What I Write About

I write about the infinite number of intersections between every day life and the good news of the God who has come to get us.

Wednesday, May 26, 2010

Conversations in my Head Meet David's Fast: Cancel the Victory Parade

A couple weeks ago I was in the midst of a dispute. And was I ever oh, so very right.

So right, in fact, I spent copious hours in my head building my case and outlining my arguments. I imagined delivering the facts and my opinions with such dizzying perfection that my antagonist would have no choice but to wilt in the face of such a tsunami of evidence presented with such aplomb.

And then I read some Scripture.

David in the Psalms is complaining about his enemies. His enemies have set unfair traps for him. They gloat when he slips up, they prowl around looking for opportunities to attack. They are pursuing him now.

But when they were in trouble and sick David says that he fasted for them as if they were his family.

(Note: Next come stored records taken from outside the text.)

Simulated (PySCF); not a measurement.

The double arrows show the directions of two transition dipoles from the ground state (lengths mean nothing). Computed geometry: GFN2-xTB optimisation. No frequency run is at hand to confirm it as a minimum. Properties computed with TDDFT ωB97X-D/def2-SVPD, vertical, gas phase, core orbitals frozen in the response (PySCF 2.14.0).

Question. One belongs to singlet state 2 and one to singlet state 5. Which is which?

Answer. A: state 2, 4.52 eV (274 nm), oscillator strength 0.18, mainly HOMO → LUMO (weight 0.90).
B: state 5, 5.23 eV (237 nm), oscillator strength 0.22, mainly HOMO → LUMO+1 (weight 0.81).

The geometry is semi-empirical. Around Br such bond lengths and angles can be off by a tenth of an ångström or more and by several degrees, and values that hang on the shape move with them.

The footnote in my study Bible encouraged me to think about fasting for my enemies. My situation was a theological dispute, not a personal attack, but I sensed that this was for me.

I put aside my outlines. I shut off the debate preparations in my head. I canceled the after-discussion victory parade.

I decided that before I fantasized about dizzying my debating partners with my self-aggrandizing arguments, I was called to love them first. I spent one day fasting and praying for the people involved, the issue at hand (which was complicated) and for unity in the church.

It was astounding how much my heart shifted in even the contemplation of such a thing, much less in the actual exercise of it.

There are many very important conversations going on within the church about any number of hot topics. Many of them, however, become over-blown, and the people involved become overly self-important, as love goes out the window in an effort to win the battle at all costs.

I wish that all of us might grow up into David's heart towards his enemies. A little fasting and praying might do wonders for the tone of our disagreements in the church.